We sat in the living room of the cottage on Birch Street in Noyac, straining to see and hear what was happening on the Moon.
Mom and dad, Kathy, Brien, Kevin and I were huddled around the little black-and-white TV we'd brought out from Yonkers for the occasion. We didn't usually watch television when were in "the country," but we had to watch this. The antenna could only pick up one decent signal -- Channel 8 in New Haven, Conn. -- so we watched ABC's coverage, with anchorman Frank Reynolds and science reporter Jules Bergman.
Watch brief excerpts from ABC's coverage
Between the low quality of the transmissions from the Moon, and the shaky signal from across Long Island Sound, it was difficult at times to follow just what was happening. Meanwhile I was trying to get the important moments on audio tape -- using a cassette recorder with a nasty habit of tangling the tape. My attention was divided between the screen and the wheels going around on the recorder.
The scratchy voice of Neil Amstrong said something about the LEM... and the cassette's take-up reel stuck. I quickly stopped the machine, popped out the cassette to straighten the tape, pushed it back in and resumed the recording. Of course, it was in that instant that Armstrong said: "That's one small step for a man..."
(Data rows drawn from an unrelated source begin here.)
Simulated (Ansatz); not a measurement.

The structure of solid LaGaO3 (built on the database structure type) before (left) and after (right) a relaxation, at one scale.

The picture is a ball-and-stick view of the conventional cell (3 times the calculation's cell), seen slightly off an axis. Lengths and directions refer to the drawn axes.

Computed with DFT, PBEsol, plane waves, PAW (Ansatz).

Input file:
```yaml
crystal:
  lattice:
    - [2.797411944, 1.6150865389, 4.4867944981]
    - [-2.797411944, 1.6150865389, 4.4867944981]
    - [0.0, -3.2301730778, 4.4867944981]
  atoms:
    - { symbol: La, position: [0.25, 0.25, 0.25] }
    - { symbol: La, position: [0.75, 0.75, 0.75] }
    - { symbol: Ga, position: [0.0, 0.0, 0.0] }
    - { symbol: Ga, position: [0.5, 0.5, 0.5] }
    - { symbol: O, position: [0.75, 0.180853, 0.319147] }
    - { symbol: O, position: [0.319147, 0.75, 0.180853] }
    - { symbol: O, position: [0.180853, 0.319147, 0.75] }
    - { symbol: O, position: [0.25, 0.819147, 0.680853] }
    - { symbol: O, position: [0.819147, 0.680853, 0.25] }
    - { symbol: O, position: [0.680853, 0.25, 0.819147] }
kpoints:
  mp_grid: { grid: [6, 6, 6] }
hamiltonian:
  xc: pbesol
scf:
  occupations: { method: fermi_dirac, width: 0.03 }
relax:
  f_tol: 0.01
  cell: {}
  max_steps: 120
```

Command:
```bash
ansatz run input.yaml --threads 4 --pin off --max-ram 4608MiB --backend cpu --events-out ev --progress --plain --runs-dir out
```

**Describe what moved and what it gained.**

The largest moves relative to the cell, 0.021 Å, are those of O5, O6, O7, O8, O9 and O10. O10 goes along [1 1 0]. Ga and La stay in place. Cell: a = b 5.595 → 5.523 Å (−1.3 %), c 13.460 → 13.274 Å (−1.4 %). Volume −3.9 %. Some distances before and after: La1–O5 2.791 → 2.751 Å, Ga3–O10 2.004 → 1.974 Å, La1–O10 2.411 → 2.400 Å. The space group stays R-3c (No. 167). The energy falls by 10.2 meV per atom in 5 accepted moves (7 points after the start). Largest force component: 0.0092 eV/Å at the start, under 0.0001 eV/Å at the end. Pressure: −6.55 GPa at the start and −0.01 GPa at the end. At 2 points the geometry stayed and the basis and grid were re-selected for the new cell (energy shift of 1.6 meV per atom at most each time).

So the audiotape record that I was so intent on creating captured the historic moment thusly: "I'm stepping down from the LEM now. (CLICK POP) One giant leap for mankind."
I've felt guilty ever since that my fussing with the recorder distracted the rest of the family from that magic moment. Hopefully they were all ignoring me and focusing on the screen. Of course, the famous words have been replayed over and over in the years since. Meanwhile that cassette is probably in a box in our storage locker. But it would be hard to find a machine to play it on.